A structure detailing how to convert prototype1 to prototype2. All

nested structures are dicts with keys matching either the prototype’s matching key or the first element in the tuple describing the prototype value (so for a tag tuple (tagname, category) the second-level key in the diff would be tagname). The the bottom level of the diff consist of tuples (old, new, instruction), where instruction can be one of “REMOVE”, “ADD”, “UPDATE” or “KEEP”.

evennia.prototypes.spawner.flatten_diff(diff)[source]

For spawning, a ‘detailed’ diff is not necessary, rather we just want instructions on how to handle each root key.

Parameters

diff (dict) – Diff produced by prototype_diff and possibly modified by the user. Note that also a pre-flattened diff will come out unchanged by this function.

Returns

flattened_diff (dict)

A flat structure detailing how to operate on each

root component of the prototype.

Notes

The flattened diff has the following possible instructions:

UPDATE, REPLACE, REMOVE

Many of the detailed diff’s values can hold nested structures with their own individual instructions. A detailed diff can have the following instructions:

REMOVE, ADD, UPDATE, KEEP

Here’s how they are translated:
  • All REMOVE -> REMOVE

  • All ADD|UPDATE -> UPDATE

  • All KEEP -> KEEP

  • Mix KEEP, UPDATE, ADD -> UPDATE

  • Mix REMOVE, KEEP, UPDATE, ADD -> REPLACE

evennia.prototypes.spawner.prototype_diff_from_object(prototype, obj, implicit_keep=True)[source]

Get a simple diff for a prototype compared to an object which may or may not already have a prototype (or has one but changed locally). For more complex migratations a manual diff may be needed.

Parameters
  • prototype (dict) – New prototype.

  • obj (Object) – Object to compare prototype against.

Returns

diff (dict) – Mapping for every prototype key: {“keyname”: “REMOVE|UPDATE|KEEP”, …} obj_prototype (dict): The prototype calculated for the given object. The diff is how to

convert this prototype into the new prototype.

implicit_keep (bool, optional): This is usually what one wants for object updating. When

set, this means the prototype diff will assume KEEP on differences between the object-generated prototype and that which is not explicitly set in the new prototype. This means e.g. that even though the object has a location, and the prototype does not specify the location, it will not be unset.

Notes

The diff is on the following form:

{“key”: (old, new, “KEEP|REPLACE|UPDATE|REMOVE”),
“attrs”: {“attrkey”: (old, new, “KEEP|REPLACE|UPDATE|REMOVE”),

“attrkey”: (old, new, “KEEP|REPLACE|UPDATE|REMOVE”), …},

“aliases”: {“aliasname”: (old, new, “KEEP…”, …}, … }

evennia.prototypes.spawner.format_diff(diff, minimal=True)[source]

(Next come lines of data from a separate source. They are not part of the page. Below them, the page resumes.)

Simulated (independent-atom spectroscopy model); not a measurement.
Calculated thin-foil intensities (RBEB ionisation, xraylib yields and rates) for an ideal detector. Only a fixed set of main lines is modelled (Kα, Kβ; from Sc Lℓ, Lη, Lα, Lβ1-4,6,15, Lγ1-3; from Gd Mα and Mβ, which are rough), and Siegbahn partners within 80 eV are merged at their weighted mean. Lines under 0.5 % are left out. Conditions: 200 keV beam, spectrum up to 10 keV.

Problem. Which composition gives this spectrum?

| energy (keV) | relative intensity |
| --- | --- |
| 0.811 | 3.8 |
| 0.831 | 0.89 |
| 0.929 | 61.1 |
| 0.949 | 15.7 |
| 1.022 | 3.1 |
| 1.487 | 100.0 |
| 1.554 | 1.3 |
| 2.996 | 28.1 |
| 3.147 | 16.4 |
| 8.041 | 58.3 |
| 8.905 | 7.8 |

Reformat a diff for presentation. This is a shortened version of the olc _format_diff_text_and_options without the options.

Parameters
  • diff (dict) – A diff as produced by prototype_diff.

  • minimal (bool, optional) – Only show changes (remove KEEPs)

Returns

texts (str) – The formatted text.

evennia.prototypes.spawner.batch_update_objects_with_prototype(prototype, diff=None, objects=None, exact=False)[source]

Update existing objects with the latest version of the prototype.

Parameters
  • prototype (str or dict) – Either the prototype_key to use or the prototype dict itself.

  • diff (dict, optional) – This a diff structure that describes how to update the protototype. If not given this will be constructed from the first object found.

  • objects (list, optional) – List of objects to update. If not given, query for these objects using the prototype’s prototype_key.

  • exact (bool, optional) – By default (False), keys not explicitly in the prototype will not be applied to the object, but will be retained as-is. This is usually what is expected - for example, one usually do not want to remove the object’s location even if it’s not set in the prototype. With exact=True, all un-specified properties of the objects will be removed if they exist. This will lead to a more accurate 1:1 correlation between the object and the prototype but is usually impractical.

Returns

changed (int) – The number of objects that had changes applied to them.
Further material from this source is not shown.